Home > Articles > Data > SQL Server

SQL Server Reference Guide

Hosted by

Toggle Open Guide Table of ContentsGuide Contents

Close Table of ContentsGuide Contents

Close Table of Contents

Database Objects: Keys

Last updated Mar 28, 2003.

We've been covering quite a bit of ground on database objects, so far, and we'll continue that discussion in this tutorial. We've learned about databases, tables, and table relationships. Along the way, I've briefly mentioned the concepts of keys, but I waited until now to discuss them in depth.

There are two types of keys: Primary and foreign. Both of them can be created when you create the table or after the fact, as long as you don't violate any of the rules I'll show you as we go along.

Let's start at the beginning and talk about primary keys.

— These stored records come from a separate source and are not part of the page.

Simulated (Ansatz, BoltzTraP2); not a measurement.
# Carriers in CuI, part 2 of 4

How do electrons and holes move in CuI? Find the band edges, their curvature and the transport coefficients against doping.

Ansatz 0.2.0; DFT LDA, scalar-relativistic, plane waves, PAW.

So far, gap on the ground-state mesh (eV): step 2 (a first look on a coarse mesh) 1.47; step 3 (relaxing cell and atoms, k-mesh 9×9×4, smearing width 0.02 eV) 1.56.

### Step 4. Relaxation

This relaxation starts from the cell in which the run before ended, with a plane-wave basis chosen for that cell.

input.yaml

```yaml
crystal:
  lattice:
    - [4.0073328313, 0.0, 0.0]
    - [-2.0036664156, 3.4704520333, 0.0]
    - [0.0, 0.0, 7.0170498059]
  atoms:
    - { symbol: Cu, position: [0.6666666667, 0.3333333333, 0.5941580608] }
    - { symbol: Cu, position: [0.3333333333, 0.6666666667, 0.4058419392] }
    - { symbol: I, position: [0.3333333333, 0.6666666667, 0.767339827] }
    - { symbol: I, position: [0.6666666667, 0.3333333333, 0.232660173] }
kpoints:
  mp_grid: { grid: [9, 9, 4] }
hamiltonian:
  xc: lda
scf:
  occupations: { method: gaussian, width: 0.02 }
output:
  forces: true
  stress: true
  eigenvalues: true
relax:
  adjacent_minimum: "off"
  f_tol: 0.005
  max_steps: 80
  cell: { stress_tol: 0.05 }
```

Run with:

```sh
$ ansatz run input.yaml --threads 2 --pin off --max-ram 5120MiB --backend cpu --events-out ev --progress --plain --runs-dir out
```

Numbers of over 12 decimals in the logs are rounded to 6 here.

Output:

The concept of a primary key is pretty simple. It's a value or set of values that makes a particular row (or record) in a table unique. A primary key forces something called entity integrity in a table. That means that no duplicate entries are allowed in a database, something I'll cover again later when we talk about table normalization.

The primary key of a table has to be unique, and it also can't be null. Recall from my last tirade about the value null – that many people think "null" contains a blank value, or zero. In fact, the null value is a placeholder; it means that the value isn't known yet. As such, you can see that a null value may or may not make a record unique, since the value isn't known.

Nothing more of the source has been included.